Transport companies are moving in droves towards 5G-powered modernisation to access greater security, flexibility and further benefits brought about by cloud infrastructures.

5g transport industry

The findings surface out of new research conducted by analytics and threat detection firm, Accedian, which discovered that the overwhelming majority (92%) of transport and logistics enterprises are intending to deploy private 5G by 2024.

Private 5G networks offer greater capacity, a more robust signal and lower latency. For transportation based enterprises, this means optimised processes, such as scaled warehouse automation, enabled augmented reality and 4K drone inspections for improved quality of service.

But barriers still remain: transport enterprises are concerned about the management and deployment complexity of private 5G networks.

Despite these challenges, almost half of respondents (46%) noted they prefer to manage their own private 5G network in-house, rather than through an external partner. This means that mobile network operators need to act now to educate the market on the benefits of tapping an outside expert to manage a smooth transition to private 5G networks.

The research shows high awareness of 5G technology, however, as an emerging market that many enterprises are just starting to fully grasp, experts are keeping an eye on trends as the early adopters pave the way.

Sergio Bea, VP of Sales at Accedian, said:

“The transport industry will benefit from private 5G adoption with increased security, high reliability, and the support of cloud applications and advanced use cases. But planning to deploy and manage the advanced network in-house will make the challenges difficult to overcome.

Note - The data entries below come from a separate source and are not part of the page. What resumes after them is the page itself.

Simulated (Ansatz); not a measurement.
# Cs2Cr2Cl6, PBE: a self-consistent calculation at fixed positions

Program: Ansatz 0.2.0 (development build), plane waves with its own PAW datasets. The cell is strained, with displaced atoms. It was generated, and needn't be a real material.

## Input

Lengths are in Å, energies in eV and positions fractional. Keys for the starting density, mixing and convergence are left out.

“Our research helps service providers become strategic partners to enterprises, guiding them through the complexity of management so the intended benefits can become fully realised. It also helps us better prepare to accelerate and assist the adoption of 5G by our valuable Transport and Logistics customers.”

Accedian collaborated with Analysys Mason to survey just over 200 respondents from large enterprises in the US, Germany, UK and Japan across six verticals to gain insight into private 5G adoption. They found that the vast majority of respondents were motivated by security and the hope that 5G will be more secure with enhanced authentication and encryption features.

Higher reliability, support for mobile use cases, flexibility of deployment, and technology ecosystem maturity were cited for three out of four respondents as further important attributes for the transport sector.

Indeed, network security is rapidly rising to become the chief priority for the transport vertical’s high mobility requirements. Over three-quarters (77%) of respondents in the transport industry said they prefer a hybrid network model; 15% prefer a network slicing model while 8% are undecided.

When it came to challenges, respondents said that cost is the highest barrier to adoption across all types of network models; others include deployment difficulty for hybrid networks, limited ability to customize the network for network slicing and management complexity for dedicated private 5G.